You may not expect to find lobbyists focused on immigration issues in Baltimore this weekend at the Pimlico Race Course, home to the Preakness Stakes. But the American Horse Council is lobbying Congress on immigration reform.

“Well, immigration has been an interest for a long, long time,” Jay Hickey says. He’s the group’s president.

The American Horse Council represents horse owners’ interests in Washington. The horse industry is worth $102 billion, and low-skilled workers from overseas are an important part of that.

“We use H-2A agricultural workers on a temporary basis on our breeding farms and our training facilities,” Hickey says.

Those visas are limited, and his group wants more of them. According to Hickey, these workers do jobs that are specialized and physical. Try as horse owners may — and they do try, Hickey notes — there aren’t many Americans who are willing do those jobs.

“You just can’t find them,” he says. “And if you can find them, they don’t want to do it, or they’re not qualified to do it.”

You’ll also find lobbyists focused on immigration issues in concert halls.

“Just like music is everywhere in our lives, it also shows up in all kinds of places in national policy,” says Heather Noonan, the League of American Orchestras’ vice president for advocacy.

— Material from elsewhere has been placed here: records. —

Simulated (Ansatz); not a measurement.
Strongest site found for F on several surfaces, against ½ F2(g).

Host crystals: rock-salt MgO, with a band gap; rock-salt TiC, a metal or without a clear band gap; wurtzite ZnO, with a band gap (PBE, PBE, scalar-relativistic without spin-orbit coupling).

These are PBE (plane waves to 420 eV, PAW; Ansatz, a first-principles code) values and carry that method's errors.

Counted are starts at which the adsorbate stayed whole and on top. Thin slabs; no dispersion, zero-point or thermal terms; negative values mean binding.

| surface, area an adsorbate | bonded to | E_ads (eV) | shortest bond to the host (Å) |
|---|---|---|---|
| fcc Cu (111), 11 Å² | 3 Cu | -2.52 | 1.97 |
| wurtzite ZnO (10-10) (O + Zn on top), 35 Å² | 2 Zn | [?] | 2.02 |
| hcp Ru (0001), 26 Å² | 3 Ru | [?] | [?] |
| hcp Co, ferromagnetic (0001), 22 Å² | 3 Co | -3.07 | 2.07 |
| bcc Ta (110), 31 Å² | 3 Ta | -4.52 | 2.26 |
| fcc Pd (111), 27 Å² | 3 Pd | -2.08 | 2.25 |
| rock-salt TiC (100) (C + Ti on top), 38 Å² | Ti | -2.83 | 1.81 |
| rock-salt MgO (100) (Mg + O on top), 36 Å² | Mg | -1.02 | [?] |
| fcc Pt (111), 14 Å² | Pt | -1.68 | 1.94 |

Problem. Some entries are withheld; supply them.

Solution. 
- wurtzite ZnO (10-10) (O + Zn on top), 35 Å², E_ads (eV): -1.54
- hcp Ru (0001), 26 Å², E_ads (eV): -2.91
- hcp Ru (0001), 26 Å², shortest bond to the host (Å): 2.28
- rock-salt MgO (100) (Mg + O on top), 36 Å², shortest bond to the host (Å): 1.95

Noonan says her group cares the most about what are called O&P visas, for soloists, “the non-immigrant, temporary work visas required to bring those artists into the United States to perform.”

It is her job, she says, to make sure visas for those performers are available.

“When the curtain goes up at 7:00 on Friday, the artist needs to be there, and the audience is expecting that they’ll be there.”

The League of American Orchestras is lobbying to make that visa process as efficient, affordable, and accessible as possible.